Ski season is almost here and if you haven’t already booked your holiday, you might be weighing up the pros and cons of each ski resort. The Alps are home to some of the finest ski resorts in the world, but with everyone looking for something unique to their own requirements, some areas are more suitable than others. So which Alps are the best? We’ve compared the top ski resorts in France, Italy and Switzerland to highlight their individual strengths and who they appeal to most, from families to thrill-seekers. A helicopter transfer in the Alps can get you to any of these destinations from Geneva in around half an hour.
The French Alps
It can be overwhelming when trying to choose a ski resort in France since the standards are high and they dominate the winter sports scene.
Les Trois Vallees
You can’t really go wrong with one the Three Valleys’ resorts for high-quality skiing. The resorts of Courchevel, Val Thorens and Meribel all have access to the 600 kilometres of pistes Les Trois Vallees covers. The ski area is the largest linked ski area in the world and it is ideal for every ability.

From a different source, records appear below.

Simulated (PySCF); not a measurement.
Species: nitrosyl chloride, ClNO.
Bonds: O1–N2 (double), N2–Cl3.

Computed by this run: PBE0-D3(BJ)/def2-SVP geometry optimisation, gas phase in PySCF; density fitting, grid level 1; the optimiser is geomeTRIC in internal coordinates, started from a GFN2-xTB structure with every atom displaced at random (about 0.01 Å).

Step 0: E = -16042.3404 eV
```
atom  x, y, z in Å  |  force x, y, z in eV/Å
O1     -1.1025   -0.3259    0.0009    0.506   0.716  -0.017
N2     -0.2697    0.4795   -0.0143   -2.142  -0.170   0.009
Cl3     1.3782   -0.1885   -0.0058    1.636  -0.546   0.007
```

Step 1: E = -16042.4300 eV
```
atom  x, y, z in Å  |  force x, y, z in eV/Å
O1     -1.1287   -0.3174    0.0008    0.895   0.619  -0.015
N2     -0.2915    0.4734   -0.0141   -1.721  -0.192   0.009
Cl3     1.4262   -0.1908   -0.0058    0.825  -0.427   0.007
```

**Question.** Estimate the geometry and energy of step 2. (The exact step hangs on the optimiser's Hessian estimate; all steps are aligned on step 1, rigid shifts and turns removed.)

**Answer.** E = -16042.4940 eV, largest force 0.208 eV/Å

Val Thorens has transformed itself into a resort to rival the France’s best over the last decade. It offers late skiing due to its location among six glaciers and has received awards such as the ‘World’s Best Ski Resort’ and ‘France’s Best Ski Resort’. Meribel has a more alpine appeal with its pretty chalets, scenic forest surroundings and friendly atmosphere, so it’s a good all-rounder for families. Courchevel stands out from the crowd for its high-end appeal and is the top choice for luxury travellers. It welcomes a roll call of A-listers and royalty each year who enjoy its high concentration of Michelin restaurants, luxurious spas and palatial accommodation.
The Espace Killy
The Espace Killy is a name that is officially no longer used but unofficially remains a handy reference for the ski area in the Tarentaise Valley. The connected resorts of Tignes and Val d’Isere are located here and offer some of the most reliable snow conditions in the Alps as well as a long season. The Grande Motte glacier offers six weeks of summer skiing and Tignes has winter scuba diving in a frozen lake. Val d’Isere and Tignes are ideal for families with their fantastic ski schools, practice lifts and beginner slopes. Val d’Isere extends its appeal to expert skiers with some advanced runs and the infamous ‘La Face’ black run. It also has a lively apre- ski scene in Val Village.
The Swiss Alps
Picture Postcard Resorts
The Swiss Alps are the place to come to for authentic alpine charm and a proud skiing heritage. As the home of the traditional “Swiss chalet”, the Swiss resorts provide a romantic refuge for a couples who want a rustic experience with all modern conveniences. Gstaad hits the spot for people with a love of aesthetics as the town has a strict preservation zone and is surrounded by the natural beauty of the Saanen Valley. Gstaad has its own castle that overlooks the resort, giving the destination a fairytale ambience. Less experienced skiers and children can practice and build confidence in a variety of learning parks for beginners. The town has a rich cultural calendar of events and a pedestrian promenade lined with designer stores.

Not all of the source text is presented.